Failures and warnings
Producing accurate error messages is notoriously difficult when it comes to PEG parsing. That's because when an input error triggers a parse failure, the parser backtracks to all the parent alternatives, tries them out, fails repetitively, before ultimately exiting with an error. Thus, failures are being emitted way after the one that's relevant. So which one should be displayed ? You also can't just short-exit on the first failure you encounter, since that would prohibit any backtracking and defeat the purpose of PEGs.
Because of PEG's backtracking nature, a parse failure isn't necessarily an input error.

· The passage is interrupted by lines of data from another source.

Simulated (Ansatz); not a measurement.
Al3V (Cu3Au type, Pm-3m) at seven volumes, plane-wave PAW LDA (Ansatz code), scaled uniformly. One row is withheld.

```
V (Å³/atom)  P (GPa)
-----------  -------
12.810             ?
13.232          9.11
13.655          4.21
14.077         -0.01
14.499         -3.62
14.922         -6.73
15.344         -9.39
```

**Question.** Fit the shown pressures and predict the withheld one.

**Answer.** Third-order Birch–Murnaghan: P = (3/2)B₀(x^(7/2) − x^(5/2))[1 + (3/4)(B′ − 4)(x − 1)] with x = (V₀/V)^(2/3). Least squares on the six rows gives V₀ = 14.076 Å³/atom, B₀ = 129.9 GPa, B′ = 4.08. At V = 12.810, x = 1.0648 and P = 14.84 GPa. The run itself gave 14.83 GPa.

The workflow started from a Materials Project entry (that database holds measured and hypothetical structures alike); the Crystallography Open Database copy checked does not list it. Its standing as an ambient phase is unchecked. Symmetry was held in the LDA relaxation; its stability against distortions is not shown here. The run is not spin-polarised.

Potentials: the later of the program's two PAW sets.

This is well explained in this paper for those who want to dive deeper into the subject matter. Other parsing algorithms like LL
or LALR
don't suffer from this problem but are also more difficult to implement and more restrictive in the type of parsing expressions they allow. Fortunately for us, there exists a way out of this. As we've just established, the main problem is to be able to "rank" failures and "guess" which ones are more relevant. By the very design of PEGs, this can never be an exact science and one has to use an approximative method, called heuristic, to produce good enough results.
Pegase implements the farthest failure heuristic, which considers the farthest failure(s) in terms of input position to be the most relevant.
The general idea is that a failure emitted at input position n will generally be more relevant than a failure emitted at position n - x, where x is a positive integer, because x more characters have been successfully recognized by the parser at that point.
Failures and warnings (called log events) are tracked at parse time. warnings
and failures
are then attached to the parse result as arrays, whether the match fails or succeeds (a successful match can produce failures, see Advanced concepts > Error recovery).
In Pegase, there are two types of failures:
- Expectation failures
These are automatically emitted when a literal, a regexp or a token mismatched, or if a portion of the input matched where it should not have (cf. negative predicates (!a
)).
const g = peg`'a' ('b' | 'c' | 'd' @token("the awesome letter d") | ![b-e] .)`;
g.parse('ae').log()
(1:2) Failure: Expected "b", "c", the awesome letter d or mismatch of "e"
> 1 | ae
| ^
You can also manually emit them in semantic actions using the $expected
hook (please note that this will override any failure emitted from inside the peg expression the action is wrapped around):
const g = peg`'a' ('b' | . ${() => {
if (!["c", "d"].includes($raw())) $expected(["c", "d"]);
}})`;
g.parse("ae").log()
(1:2) Failure: Expected "b", "c" or "d"
> 1 | ae
| ^
- Semantic failures
These are emitted by calling the $fail
hook from a semantic action. They're useful when dealing with errors that can not be expressed as missing terminals, like undeclared identifiers, type errors, break
statements outside of loops, etc. Such errors will also override any failure emitted from inside the peg expression the action is wrapped around. They don't terminate the parser directly either and can thus act as backtracking instructions.
const g = peg`[a-z]+ ${() => {
const val = $context().get($raw());
if (!val) $fail(`Undeclared identifier "${$raw()}"`);
else return val;
}}`;
const context = new Map([["foo", 42], ["bar", 18]]);
g.value("foo", { context })
42
g.parse("baz", { context }).log()
(1:1) Failure: Undeclared identifier "baz"
> 1 | baz
| ^
If there are several failures at the farthest position n, they are folded into one with the following logic:
- If they're only expectation failures, the expectations are merged as illustrated above.
- If there is a semantic failure, it will override all other failures. In case of multiple semantic failures at the same position, the last one will win.
If you want to identify multiple input errors at once, you have to do error recovery. This is done using failure commits and synchronization expressions (...a
). See Advanced concepts > Error recovery for more info.
Warnings can be emitted in semantic actions using the $warn
hook. They are collected in a side-effect manner and don't influence the parsing process:
const p = peg`
declaration:
'class'
($identifier ${() => {
if (!/^[A-Z]/.test($raw()))
$warn("Class names should be capitalized");
}})
'{' '}'
$identifier: [a-zA-Z]+
`;
p.parse("class test {").log()
(1:7) Warning: Class names should be capitalized
> 1 | class test {
| ^
(1:13) Failure: Expected "}"
> 1 | class test {
| ^
- If you want to do more elaborated stuff than to simply pretty-print the logs, like processing them programmatically, you have direct access using the
warnings
andfailures
properties on the result object. These are just arrays of objects describing the log events. Please see API >Parser
for more details. - Warnings and failures can also be emitted during AST visits. See Advanced concepts > AST and visitors.